Thanks for valuable feedback

We appreciate the time you took to share your valuable feedback with us. For the visual demonstration, we provide image results in the Supplementary Material PDF (cause we can not directly submit figs on openreview).

Q.1 Concern about application.

There is indeed a demand for model merging techniques within the community; in fact, this technology is needed in our industrial products. Even though there are LoRAs available to achieve lightweight models, achieving satisfactory strong performance still requires full parameter fine-tuning and most top powerful models are still in the form of base models in the communities. In situations, we exactly should use the satisfying models and only have access to the base model (maybe the LoRAs are merged into the UNet), our approach is proposed to address this issue. Besides, the frequently used weighted merging is also trying to achieve the target but it is not flexible enough, so the application of our approach is desirable among the community.

Q.2 Necessity of model merging.

As mentioned above, the situation our method aims to address is the desire to flexibly and efficiently utilize existing expert models in the community, as these expert models are highly valuable due to being fine-tuned on high-quality datasets and can accurately satisfy our application requirements. The SDXL can cover many styles but it is too generalized and coarse, causing it not able to meet the needs of practical or even commercial applications.

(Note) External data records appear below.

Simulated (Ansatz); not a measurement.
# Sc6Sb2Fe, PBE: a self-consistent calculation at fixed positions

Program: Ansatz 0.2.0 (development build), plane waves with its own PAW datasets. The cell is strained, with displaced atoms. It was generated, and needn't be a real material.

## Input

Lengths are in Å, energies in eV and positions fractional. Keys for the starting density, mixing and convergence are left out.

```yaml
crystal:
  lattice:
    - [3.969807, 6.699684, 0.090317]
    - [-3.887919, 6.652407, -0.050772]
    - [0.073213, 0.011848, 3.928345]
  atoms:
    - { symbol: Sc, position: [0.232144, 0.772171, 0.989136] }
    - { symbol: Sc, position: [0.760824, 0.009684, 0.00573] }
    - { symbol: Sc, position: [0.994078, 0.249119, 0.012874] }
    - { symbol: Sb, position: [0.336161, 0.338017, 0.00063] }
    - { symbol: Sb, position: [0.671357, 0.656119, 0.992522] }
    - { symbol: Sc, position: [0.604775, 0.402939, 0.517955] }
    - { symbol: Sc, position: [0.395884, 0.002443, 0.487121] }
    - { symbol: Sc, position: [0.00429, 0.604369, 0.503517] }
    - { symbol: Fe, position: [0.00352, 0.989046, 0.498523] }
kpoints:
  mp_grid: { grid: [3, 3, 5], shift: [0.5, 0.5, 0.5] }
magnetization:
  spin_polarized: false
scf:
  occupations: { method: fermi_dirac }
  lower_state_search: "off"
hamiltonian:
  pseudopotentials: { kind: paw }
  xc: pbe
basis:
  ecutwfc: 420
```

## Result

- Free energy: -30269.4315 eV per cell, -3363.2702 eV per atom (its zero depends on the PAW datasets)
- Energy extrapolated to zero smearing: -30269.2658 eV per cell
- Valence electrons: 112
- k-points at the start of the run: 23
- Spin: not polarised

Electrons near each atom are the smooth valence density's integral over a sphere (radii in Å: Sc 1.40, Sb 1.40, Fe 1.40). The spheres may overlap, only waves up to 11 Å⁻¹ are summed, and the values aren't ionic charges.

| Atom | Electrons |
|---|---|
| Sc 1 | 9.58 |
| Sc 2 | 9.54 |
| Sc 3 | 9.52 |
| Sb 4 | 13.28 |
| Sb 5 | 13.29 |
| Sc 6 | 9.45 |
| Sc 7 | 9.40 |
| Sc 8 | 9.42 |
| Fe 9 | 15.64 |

Compared to specific expert models, prompt tuning alone is very inefficient and falls far short of meeting application requirements and we conduct experiments to illustrate this. As shown in Figure 3 in the PDF, we try to control the style by adding keywords on SDXL, but the results are far from reaching the performance of our approach and other advantages of our DMM like style mixing are completely impossible.

To put it bluntly, these fine-tuned models are indeed prettier than SDXL in practice, and in many cases, we exactly need to leverage these ready-made models for reasons like their high quality, unique strengths, etc. After all, they are carefully fine-tuned by users and possess domain-specific knowledge, making them more practical and effective compared to a general base model.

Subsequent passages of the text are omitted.